How to Choose a Financial Institution

Thinking about changing financial institutions? First, you need to decide if you want to keep your hard-earned money with a bank or a credit union. Then, you should determine which financial institution has the products and services you need to achieve your goals.

Banks vs. Credit Unions

The biggest difference between a bank and a credit union is who it’s “owned” by. Banks are for-profit enterprises owned by a group of investors, otherwise known as shareholders. In order for the shareholders get a return on their investment, they often have higher fees and minimum balances required for accounts.

Credit unions are not-for-profit financial institutions owned by their members. You must meet a set of requirements and pay a (usually small) membership fee to become part of a credit union. In the interest of the people they are serving, credit union profits are reinvested to provide financial education, lower interest rates on loans, and higher dividends for savings accounts.

Once you have narrowed down your search between a bank or credit union, ask yourself the following questions.

1. Does the financial institution have products and services you need?

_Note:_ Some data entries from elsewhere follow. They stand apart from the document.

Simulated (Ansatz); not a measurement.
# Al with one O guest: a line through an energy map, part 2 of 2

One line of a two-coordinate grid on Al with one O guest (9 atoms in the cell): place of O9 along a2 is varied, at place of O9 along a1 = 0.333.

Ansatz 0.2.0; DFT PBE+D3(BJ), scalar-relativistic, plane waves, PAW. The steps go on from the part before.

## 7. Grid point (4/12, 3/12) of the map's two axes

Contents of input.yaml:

While most financial institutions offer the basics, checking and savings accounts, you may have specialized needs. If you have a business, you may want an institution that has a robust business services team to provide useful connections to help your business grow and be there to help you find the right financing.

If you are about to head off to college, you may want an institution that understands student loans inside and out so you don’t pay them forever after you get the degree. Or, if you are leaving your home to go to school, you may need a flexible checking account that waives ATM fees whenever/wherever you need to pull out cash.

If you want to buy a house in the future, look for one that offers great rates and can help through the process. If you want to build your savings, ensure they offer high dividends. Every financial institution has its niche to best serve you.

2. Are they convenient for you?

A financial institution can serve you in multiple ways. They can serve you online, in a branch, or over the phone, so you need to ask yourself: What’s convenient for me?

If you are on the go, you may look for a financial institution that has enhanced digital online tools, such as:

  • Bill pay
  • Open new accounts
  • Transfer funds to different accounts – internally and externally
  • Remote check deposit

You may prefer a face-to-face conversation. If that is the case, you need to look for local institutions in your area with excellent customer service. Usually, a credit union is comprised of locals who get to know you and are ready to help you reach your goals. To evaluate the best in your area, you may want to check online reviews.

3. What are their rates?

Before choosing a financial institution, you need to review their rates. You want the best of both worlds – lower rates for loans and higher rates for savings accounts. While these rates fluctuate, you should be able to see trends with each institution. Banks usually offer higher loan rates while credit unions offer higher rates for their savings accounts so you can earn dividends on your money.

Your money should work for you.

4. What perks do they offer?

How is your financial institution working for you? Some common perks to look for are:

  • Account minimums – The less money it takes to open an account the better.
  • Security features – Your money needs to be secure. Some financial institutions go above and beyond to recognize signs and keep your money safe from fraudsters.
  • FDIC or NCUA – If something bad happens, you should have “insurance” on your money. Ensure your new financial institution is insured through the Federal Deposit Insurance Corporation or National Credit Union Association.
  • 24/7 customer service – Questions occur outside of 9-5 bank hours. Instead of remembering it the next day, maybe you can get an answer in a few minutes.

You shouldn’t be on this journey alone. You deserve to have all the savings, spending, and borrowing opportunities. Choose a financial institution that keeps your interests and goals top of mind.